Sydney - The death of Australian motorcyclist Andy Caldecott in the Dakar Rally has sent shockwaves through the local community which helped fund his international career.
Caldecott died from a fatal neck injury after crashing on the 599km ninth stage of the Dakar Rally in Mauritania
on Monday. Organisers said he likely died instantly.
Family friend David Flintoff said Caldecott's hometown of Keith, in South Australia, was in mourning.
Local fundraising efforts had led to the 41-year-old entering last year's Dakar Rally, at which he won two stages and finished sixth overall.US$90 000 to cover expenses
Entrants are required to pay US$90 000 dollars to cover airfares, fuel, insurance and other expenses to race.
"He thinks the community has supported him, which they have done... but he's certainly done a lot more for the community than a lot of people have done," Flintoff told ABC radio.
Local Tatiara council chairman John Ross said Caldecott was a role model.
"He was very easygoing, very humble and always ready to go out of his way to help anybody," Ross said. "Andy has certainly become one of Tatiara's favourite sons, he was almost an idol in Keith."
Caldecott had not been scheduled to compete in this year's race but was called in at the last minute to replace Spaniard Jordi Duran, who pulled out injured in December.
Ahead of the race he said he had a good feeling about the rally, saying: "It's likely my adrenaline will help me to succeed."
Despite a lack of preparation, Caldecott won the third stage in Morocco.'Could have won it'
ABC motorsport commentator Wil Hagon said Caldecott, a specialist in the desert and four-time winner of the Australian Safari from 2000 to 2003, could have won the Dakar race if he had competed in it earlier in his career.

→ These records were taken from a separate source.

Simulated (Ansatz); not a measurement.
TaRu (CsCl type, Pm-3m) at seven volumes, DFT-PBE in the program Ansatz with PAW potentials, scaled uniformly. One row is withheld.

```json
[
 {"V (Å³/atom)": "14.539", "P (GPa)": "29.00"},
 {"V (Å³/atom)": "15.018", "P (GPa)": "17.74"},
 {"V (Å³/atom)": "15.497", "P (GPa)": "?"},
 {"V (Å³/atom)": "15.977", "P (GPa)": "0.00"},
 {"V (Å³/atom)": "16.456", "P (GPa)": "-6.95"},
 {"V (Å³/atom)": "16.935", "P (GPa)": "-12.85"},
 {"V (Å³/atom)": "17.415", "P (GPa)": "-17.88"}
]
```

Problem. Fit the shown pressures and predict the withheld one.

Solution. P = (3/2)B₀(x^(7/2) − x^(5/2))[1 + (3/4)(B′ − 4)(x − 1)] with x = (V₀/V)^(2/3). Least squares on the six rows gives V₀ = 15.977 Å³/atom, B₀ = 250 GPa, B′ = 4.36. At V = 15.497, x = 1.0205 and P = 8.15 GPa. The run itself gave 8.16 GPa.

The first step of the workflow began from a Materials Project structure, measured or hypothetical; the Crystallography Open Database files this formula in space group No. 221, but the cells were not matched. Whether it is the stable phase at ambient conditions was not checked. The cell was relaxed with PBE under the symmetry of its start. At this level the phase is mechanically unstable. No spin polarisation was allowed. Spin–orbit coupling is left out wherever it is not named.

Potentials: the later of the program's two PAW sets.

"He probably could have won the bikes section several times because he would have been there 10 years earlier learning it, getting faster with the event as he built his experience and so on," he said.
"Frankly he probably went there too late only in the sense of it is an incredibly tough event. I don't know if anybody realises really how gruelling it is both physically but also mentally."
Caldecott is survived by his wife Tracey and daughter Caitlin.